I’m surprised another fact, the one that tells us Harry Kane has recently become a father, has not been more widely reported. “”Who’s the Daddy?” being asked of the hat-trick getter on live television truly plumbed “journalistic reporting” to depths that not even The Sun or the Telegraph can dream of. Harry scored three, WBA returned back to the Black Country in a very black mood.
Sales of my “Hughes Out!” banners are likely to take a bit of a hit this week. Mind you, I could not have expected to make my millions the week after Stoke played Sunderland could I? Unsurprisingly Sunderland were woeful and Jermain Defoe still managed to score. Get yourself down to West Ham Jermain, end your career with a smile on your face. Still, Jeremain Lens will be happy. The Sunderland midfielder believes it will be much easier to leave Sunderland if they get relegated. I would imagine his wish might come true sooner than he thinks if he keeps saying that in front of David Moyes.

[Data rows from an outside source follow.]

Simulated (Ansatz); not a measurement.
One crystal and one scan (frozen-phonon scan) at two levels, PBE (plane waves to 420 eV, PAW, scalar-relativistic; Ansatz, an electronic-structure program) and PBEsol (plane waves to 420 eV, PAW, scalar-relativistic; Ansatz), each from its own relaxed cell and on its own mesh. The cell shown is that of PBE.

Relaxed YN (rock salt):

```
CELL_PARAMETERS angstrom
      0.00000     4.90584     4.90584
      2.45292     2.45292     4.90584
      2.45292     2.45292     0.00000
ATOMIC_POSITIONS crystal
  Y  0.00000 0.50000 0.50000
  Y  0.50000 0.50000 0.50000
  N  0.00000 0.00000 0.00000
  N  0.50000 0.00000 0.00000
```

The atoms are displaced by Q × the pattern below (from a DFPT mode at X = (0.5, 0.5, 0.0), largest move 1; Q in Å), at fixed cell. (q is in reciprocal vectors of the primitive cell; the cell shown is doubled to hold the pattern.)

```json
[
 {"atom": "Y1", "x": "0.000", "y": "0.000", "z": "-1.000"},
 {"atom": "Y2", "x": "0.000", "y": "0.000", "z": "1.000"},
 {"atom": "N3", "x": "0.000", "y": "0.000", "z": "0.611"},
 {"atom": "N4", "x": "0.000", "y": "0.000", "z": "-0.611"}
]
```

I have a theory about the whole Diego Costa thing, despite Antonio Conte assuring us “he is only injured.” I reckon that Jose was out to dinner with his agent, Jorge Mendes, and they played a game of truth or dare. Mendes chose dare, and Jose challenged him to get Costa to believe there was a Chinese club willing to pay him £36m a year. I bet Jose is having a right laugh about that at Old Trafford right now. People seem to think that the rumour has even more legs because Mendes is currently in China. People, people. Mendes is an agent. He has players he wants to move on because he gets a whopping big cut every time he does it. Don’t act all surprised that he is hanging around where the money clearly is, he isn’t stupid. Anyway, Chelsea didn’t miss Costa as they managed to beat Leicester 3-0. Claudio is tinkering properly now. This isn’t going to end well for Claudio. Please, please resign before your legacy is tarnished. Go out in a Champions League blaze of glory and call it a day then. Nobody wants to see you sacked.
Nobody wants me to comment on Watford and Middlesboro do they? No? Good. Moving on.
Sunday was all about Merseyside against Manchester, and it was a little one sided in the first game. What’s that Pep? The Premier League is tougher than you expected? Can you please tell that to all the Bundesliga and La Liga fanboys that are used to two, maybe three teams being able to actually win their league? I know it’s not John Stones fault he cost £50m. I know it’s not his fault he is still only 22. I know it takes time for a manager like Pep to come in and convey his very clever tactics to a new group of players in a tough league. I know all this. But it’s still very funny to watch them get turned over 4-0 by Everton of all people. Tom Davies is now my favourite Premier League player as he is young, English, Everton through and through and most importantly, he wears black boots. You can’t beat that. As for City? Never has a club had so much money and spent it so badly over the course of a decade. With their resources, no other club in England should be getting near them. Incredible, and United fans were saying earlier in the season that they hope Pep will get as many pelters as José if and when the tide turns. Oh, he will. Mind you, Pep shuffling from foot to foot in the post match interview was more KM covered than Yaya managed all day. After that performance, it is fair to say all doping charges against City will be dropped.
Pogba dabbed his way through the first half at Old Trafford. He dabbed his way to giving away a penalty with an outstretched arm. He dabbed his way to throttling Jordan Henderson. In fact, he dabbed his way to somehow avoiding two yellow card in the first 45 minutes. I don’t think José can claim to be unlucky any longer as United’s equaliser came from an offside Valencia slinging in a cross to the big man. No, not Zlatan but Fellaini. He hit the post and then the other big man, yes Zlatan, scored the equaliser and looked like he quite enjoyed it too. Not as much as Chelsea and Spurs enjoyed it however. Liverpool in shock failure to close a game out, and that is why they won’t win the title folks.
Chelsea lead it by seven points. With or without Costa, the title is theirs. Honest.